Grimes confirmed that Sigler's job for 10 years was to sell information to the Soviets about U.S. radar and missile systems - information carefully concoted by the Army to mislead the Russians, Diamond said.

Grimes told the attorney that Sigler flunked a routine polygraph test in March. Subsequent questioning beginning April 4 at Ft. Meade convinced U.S. officials that Sigler had told the Russians more than he should have, Grimes indicated.

Sigler did this, Grimes said, because he had fallen in love with the intelligence game and wanted to stay in it at a time when the Russians were berating him for the low quality of information he was selling them.

Grimes said the Sigler has trouble remembering exactly what he had told the Russians. Since Sigler died alone in his hotel room before disclosing everything he told the Russians, the Army was faced with the impossible task of trying to take counter measures against the results of Sigler's unknown divulgences, Grimes told the attorney.

According to Grimes. Sigler had a "loose tongue" when drinking and U.S. agents learned that the Russians had gotten Sigler drunk. Sigler was told during his Ft. Meade questioning, according to this version, that he would never again be able to function as an agent - a factor that might have driven him toward suicide, in the Army's account to Diamond.

Mrs. Sigler thinks her husband was beaten, possibly tortured and murdered, after he was put through a lengthy series of polygraph tests at USAINTA's offices.

The day before he died, he told his wife cryptically over the phone, "I guess I got into some trouble, but it's not us, it's them. If the tests go well today, they'll let me go tomorrow. Be a good girl."

Police and Army investigators reported the Sigler was founded sprawled on the floor of the motel room fully dressed. A 12-foot length of two-ply electrical cord had been cut from a lamp in the room and then stripped of insulation leaving two bare wire ends. One was wrapped around each of Sigler's upper arms, and the other end of the cord was plugged into the wall socket.

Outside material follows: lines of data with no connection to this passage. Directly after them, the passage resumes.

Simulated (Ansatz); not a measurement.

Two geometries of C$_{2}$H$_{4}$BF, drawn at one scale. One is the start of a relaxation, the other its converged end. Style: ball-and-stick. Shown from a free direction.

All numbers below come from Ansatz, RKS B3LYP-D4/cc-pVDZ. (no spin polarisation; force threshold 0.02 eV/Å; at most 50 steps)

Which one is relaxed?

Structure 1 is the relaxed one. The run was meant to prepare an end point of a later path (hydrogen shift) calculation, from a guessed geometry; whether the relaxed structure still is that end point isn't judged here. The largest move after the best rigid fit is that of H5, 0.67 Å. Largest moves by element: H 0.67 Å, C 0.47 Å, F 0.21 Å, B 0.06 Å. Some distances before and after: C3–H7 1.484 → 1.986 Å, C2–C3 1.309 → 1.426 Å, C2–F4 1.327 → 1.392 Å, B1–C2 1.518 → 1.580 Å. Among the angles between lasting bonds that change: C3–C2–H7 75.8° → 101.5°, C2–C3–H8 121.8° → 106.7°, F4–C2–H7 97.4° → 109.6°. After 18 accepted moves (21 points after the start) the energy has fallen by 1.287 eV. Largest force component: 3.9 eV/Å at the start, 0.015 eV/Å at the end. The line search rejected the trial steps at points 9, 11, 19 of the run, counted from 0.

An Army intelligence agent and the motel's night manager discovered the body. A chair had been placed on top of another one near the light switch, and police theorized that Sigler sat on the top chair and flipped the light switch to activate the socket into which he was plunged.

He may then have been thrown to the floor, according to the official view, although officials have no comprehensive explanation for why such an unusual procedure might have been followed.

According to investigators, Sigler left this note in his hotel room written in longhand on hotel stationery:

"1. I don't know what I'm guilty of.

2. Then why the positive response?

3. Acting?

4. Lying?

5. Don't know the difference?"

6. Too bad!

I've given up all hope. I wish I knew. I wish I knew. I tried too hard. I'm dead."

Mrs. Sigler hired Diamond, a corporate affairs attorney who usually steers clear of criminal cases, to mount a lawsuit. Diamond, 36, said he was a highly paid Dallas attorney until a few years ago when he moved here to get out of the rat race of the big city.

Diamond said he though Mrs. Sigler was "crazy" when she first came in with her story, so he charged her a stiff fee. Events befalling him and others since he took the case have helped change his mind.

Diamond said that private investigators and others who visit Mrs. Sigler's house here have been followed by cars bearing Army stickers.

Diamond's house was broken into twice after he took the case, he said, and although there was valuables on the premises, nothing was taken.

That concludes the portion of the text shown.